Ford Motor Company’s GT is a great example of a car that depends on cross-border trade. It is assembled at Multimatic in Markham, Ontario with parts from multiple sources. (Photo: Ford)
We hear a lot about the uncertainties the Canadian automobile industry faces due to the NAFTA renegotiations, and rightly so, since many Canadian jobs depend on it.
Looking across the Atlantic, there are similarities with the uncertainties Brexit has brought to the UK automobile industry: There is no Canadian brand of automobile but several foreign brands have assembly plants in Canada – Fiat Chrysler in Brampton and Windsor, Ford in Oakville, GM in Oshawa and Ingersoll, Honda in Alliston, and Toyota in Cambridge and Woodstock. These plants rely on the free movement of parts and assembled vehicles between Canada, the US and Mexico made possible by NAFTA, as automotive supply chains crisscross the continent.
Vehicles assembled in any NAFTA country contain parts produced in all three. Every year, Canada produces around 2.4 million vehicles, 85 percent of which are exported to the US, while about 900,000 vehicles assembled in the US are imported into Canada. Closely integrated into NAFTA, the Canadian automotive industry is a major contributor to our economy and employs over half a million people.
The UK auto industry
Across the Atlantic, well-known UK brands are now foreign-owned, Jaguar Land Rover by Tata Motors of India, Mini Cooper and Rolls Royce by Germany’s BMW, Bentley by Germany’s Volkswagen, Vauxhall by France’s Peugeot and MG by China’s SAIC.
Although theses famous brands are no-longer locally owned, they still have assembly plants in the UK, and in addition to these, several global brands manufacture automobiles there, namely Ford, Honda, Nissan and Toyota. The UK car industry, which employs close to 800,000 people, has enjoyed a renaissance over the past two decades, thanks to investments made by foreign car makers, premised on the UK being a member of the EU, which enabled the export of UK-made vehicles to continental Europe without incurring tariffs.
The Brexit challenge
Brexit poses two big challenges to car makers with UK plants. First is the period of uncertainty during the Brexit negotiations. They could last at least two years and prompt these manufacturers to place important work on model upgrades with their operations elsewhere in the world.
Second, if the UK’s access to the EU single market after Brexit involves trade barriers, tariff and/or non-tariff, some UK car factories could close as they become uncompetitive. And, in the meantime, companies are unlikely to make new investments in the UK, as long as there is uncertainty on tariffs.
What’s at stake
To illustrate these challenges in logistics terms, every day, 1,100 trucks deliver some CA$60 million worth of parts and components from continental Europe to UK vehicle and engine plants. And every day, these components help build 6,600 cars and 9,800 engines, the bulk of which are then shipped back to EU customers and assembly plants. In 2016, 80 percent of the UK automobile production was exported, of which 52.8 percent went to the EU. And the other way around, 81 percent of vehicles imported into the UK came from the EU.

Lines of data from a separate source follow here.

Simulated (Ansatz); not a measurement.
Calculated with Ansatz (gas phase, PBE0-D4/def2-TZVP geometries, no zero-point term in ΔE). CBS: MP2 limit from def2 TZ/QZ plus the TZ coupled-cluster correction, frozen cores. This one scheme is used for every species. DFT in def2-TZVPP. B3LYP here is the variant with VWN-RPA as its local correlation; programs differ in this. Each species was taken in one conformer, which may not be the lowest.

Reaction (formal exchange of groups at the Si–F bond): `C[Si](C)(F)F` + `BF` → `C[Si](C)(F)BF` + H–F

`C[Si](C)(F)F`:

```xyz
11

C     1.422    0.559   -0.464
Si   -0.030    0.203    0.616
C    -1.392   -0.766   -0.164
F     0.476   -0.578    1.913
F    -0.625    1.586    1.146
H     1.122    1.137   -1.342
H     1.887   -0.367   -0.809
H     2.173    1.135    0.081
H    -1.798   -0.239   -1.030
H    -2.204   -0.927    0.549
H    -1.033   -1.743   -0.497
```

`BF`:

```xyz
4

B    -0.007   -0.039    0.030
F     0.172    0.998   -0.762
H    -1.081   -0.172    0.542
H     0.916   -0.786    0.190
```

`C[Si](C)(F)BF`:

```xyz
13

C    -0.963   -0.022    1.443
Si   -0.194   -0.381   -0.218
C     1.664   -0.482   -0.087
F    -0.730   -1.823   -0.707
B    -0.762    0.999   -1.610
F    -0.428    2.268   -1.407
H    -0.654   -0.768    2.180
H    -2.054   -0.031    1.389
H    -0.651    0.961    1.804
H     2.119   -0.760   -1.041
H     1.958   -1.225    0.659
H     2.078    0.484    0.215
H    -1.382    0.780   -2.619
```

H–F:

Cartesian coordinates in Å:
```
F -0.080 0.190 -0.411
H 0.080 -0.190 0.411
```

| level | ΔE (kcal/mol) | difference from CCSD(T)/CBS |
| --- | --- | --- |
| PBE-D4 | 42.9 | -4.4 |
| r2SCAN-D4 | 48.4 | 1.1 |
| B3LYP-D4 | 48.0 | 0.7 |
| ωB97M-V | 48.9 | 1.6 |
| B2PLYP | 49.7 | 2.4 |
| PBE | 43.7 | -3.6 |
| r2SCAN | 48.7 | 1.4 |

Thanks to NAFTA, most Customs tariffs within the region are at zero percent, providing goods meet specific rules of origin, i.e. at least 50 percent of the net cost of auto parts must originate in the region. The UK’s integration with the EU goes way beyond NAFTA, since there is no border for goods within the 28-nation union, no Customs and therefore, no tariffs.
During the Brexit negotiations, the UK government repeats that their objective is a “frictionless’’ Customs border. This may seem a bit unrealistic, as it’s hard to see how a country could leave the EU and still expect trade to flow without borders and/or tariffs. As the saying goes, it’s like having your cake and eating it too.
In both contexts, NAFTA and Brexit, one option could be to revert to WTO tariffs. Under these, UK made parts would pay around three percent duties in the EU and UK made vehicles would face 10 percent duties. Canadian-made auto parts and vehicles would pay around 2.5 percent duties in the US, while US-made auto parts and vehicles would pay around six percent duties in Canada.
To realize the importance of our bilateral trade, let’s look at the relative sizes of our economies and of our trade with our respective partners. In 2016, the EU was the UK’s largest trading partner, with UK exports of goods to the EU reaching $405 billion (43 percent of total UK exports) while UK imports from the EU stood at $545 billion (54 percent of total UK imports).
Canadian exports of goods to the US stood at $366 billion (76 percent of total Canadian exports) while Canada imported $267 billion worth of goods from the US (53 percent of the total). As to our economies, the US GDP represents about nine times Canada’s and the EU’s GDP also represents about nine times the UK’s GDP, so we are in a situation similar to our UK cousins across the Atlantic.
The big difference is the UK has chosen to leave the EU – albeit by a very narrow margin – in a referendum held in June 2016, while it was not Canada’s decision to put NAFTA in question and renegotiate the agreement.